Lightfoot's Divided House is Crumbling

June 26, 2020
No items found.

Time for the mayor to stop playing politics and do the right thing?

The bloodbath in Chicago that claimed 14 lives and injured over 100 people last weekend is the final sign that Mayor Lori Lightfoot’s administration has imploded.

The reason is easy enough to see:  Lightfoot has attempted the impossible task of catering to her progressive allies while at the same time trying to govern Chicago. Throughout the country, the evidence abounds that progressivism and effectively governing are mutually exclusive.  Progressive governance leads to disaster.  Seattle’s violent, filthy autonomous zone is perhaps the best example of where Chicago and the rest of the country could be headed.

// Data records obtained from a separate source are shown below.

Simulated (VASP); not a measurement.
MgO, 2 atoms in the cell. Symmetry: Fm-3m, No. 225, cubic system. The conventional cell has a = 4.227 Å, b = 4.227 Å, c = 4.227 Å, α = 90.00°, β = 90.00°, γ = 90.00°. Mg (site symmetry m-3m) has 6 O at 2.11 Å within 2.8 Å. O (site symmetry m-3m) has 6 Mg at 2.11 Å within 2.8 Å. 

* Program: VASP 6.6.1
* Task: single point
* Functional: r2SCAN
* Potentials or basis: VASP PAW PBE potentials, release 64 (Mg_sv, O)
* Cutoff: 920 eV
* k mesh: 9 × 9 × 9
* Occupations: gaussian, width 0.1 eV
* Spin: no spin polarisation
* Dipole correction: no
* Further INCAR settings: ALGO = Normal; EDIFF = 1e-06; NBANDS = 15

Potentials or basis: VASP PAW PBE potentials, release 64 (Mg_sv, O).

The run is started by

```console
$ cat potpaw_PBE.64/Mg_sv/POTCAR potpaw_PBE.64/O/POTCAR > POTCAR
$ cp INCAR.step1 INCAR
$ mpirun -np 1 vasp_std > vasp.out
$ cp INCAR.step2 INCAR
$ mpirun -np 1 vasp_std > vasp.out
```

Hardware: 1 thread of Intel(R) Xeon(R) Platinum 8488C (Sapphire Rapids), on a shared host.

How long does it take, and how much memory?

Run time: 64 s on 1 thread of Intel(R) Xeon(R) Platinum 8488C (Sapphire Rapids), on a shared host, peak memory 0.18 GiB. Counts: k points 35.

Prior to last weekend’s bloodbath, Lighfoot’s schizophrenic leadership of the city was on full display. To her credit, she rejected the progressive lunacy of defunding the police. But at the same time, Lightfoot used the rioting and looting that has left much of the city a near ghost town as an opportunity to attack the police when officers reacted to the unjustified and illegal abuse from “demonstrators.” For a mayor who has revealed a short fuse of her own, attacking officers with such venom only threw gas on the anti-police attacks throughout the city and encouraged more anti-police passion among “demonstrators.”

Appearing with Bobby Rush in what appeared to be a well-rehearsed press conference to condemn the police on the highly suspicious claim the exhausted police officers had no right to unwind at Rush’s office, which had just been broken into, was perhaps the worst move Lightfoot could make. Once again, it fanned the anti-police flames throughout the city. In the press conference dog and pony show, so similar to Cook County State’s Attorney Kimberly Foxx appearing with Rush to justify her decision not to prosecute Jesse Smollet, it was as if Lightfoot was reassuring the progressives in the city that she was ultimately on their side.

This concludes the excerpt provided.